So after making a round of matrices and fixing post-bleach, I bottled up the plain fixer thinking I might do some more prints that night. Last night - a week or two later - I was playing with Lith and noticed I still had that used fixer and trayed it, but I assumed it was dead without the sulfite.

Some folks on APUG use the film leader test to determine fixer life, others say film-leader doesn't address the differences between fixing paper and film. I just took a strip of paper in room light, bent it so half hung in the fix tray, tested two and three minute strips, and dropped into a graduate with Liquidol (Dektol) 1:9, my standard paper soup. The unfixed halves went straight black, the fixed halves pure white. Even 2 minutes in plain hypo left the paper totally white, so I settled on 3 minutes fixing time. I tested every 3 or 4 prints and the stuff was still good.

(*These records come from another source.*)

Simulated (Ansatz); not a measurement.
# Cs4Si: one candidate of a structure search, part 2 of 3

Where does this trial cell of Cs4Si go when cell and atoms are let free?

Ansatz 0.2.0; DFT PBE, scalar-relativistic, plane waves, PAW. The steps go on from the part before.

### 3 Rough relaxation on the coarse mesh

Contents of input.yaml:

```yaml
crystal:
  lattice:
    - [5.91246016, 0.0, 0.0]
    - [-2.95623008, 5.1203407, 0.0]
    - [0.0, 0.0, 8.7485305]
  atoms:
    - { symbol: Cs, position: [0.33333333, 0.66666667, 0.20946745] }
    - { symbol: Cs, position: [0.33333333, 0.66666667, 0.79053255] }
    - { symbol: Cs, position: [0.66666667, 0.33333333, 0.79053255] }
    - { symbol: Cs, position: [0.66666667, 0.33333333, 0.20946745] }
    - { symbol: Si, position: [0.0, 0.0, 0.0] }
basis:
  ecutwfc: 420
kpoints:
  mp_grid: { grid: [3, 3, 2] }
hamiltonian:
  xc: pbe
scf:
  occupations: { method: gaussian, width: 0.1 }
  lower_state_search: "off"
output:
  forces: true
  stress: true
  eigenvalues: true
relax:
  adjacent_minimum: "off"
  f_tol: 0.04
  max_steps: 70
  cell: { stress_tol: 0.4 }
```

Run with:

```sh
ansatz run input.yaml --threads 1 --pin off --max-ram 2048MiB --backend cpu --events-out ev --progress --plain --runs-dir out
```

I was just using single-bath fixing as well... all I had new was rapid fix, these were just tests, and (I'm assuming) the single bath was doing what it was intended to do, remove the unneeded silver.

Now, my brain clouds up and eyes glaze over when people start saying "well, the silver halides are transmorgified into gluten strands which your test does not address" (love you chemists, but my brain is just full these days I guess). Beyond the science involved, I'm assuming the paper strip test tells me the stuff is doing its job (yet everything I've read says that particular fix batch should be dead by now).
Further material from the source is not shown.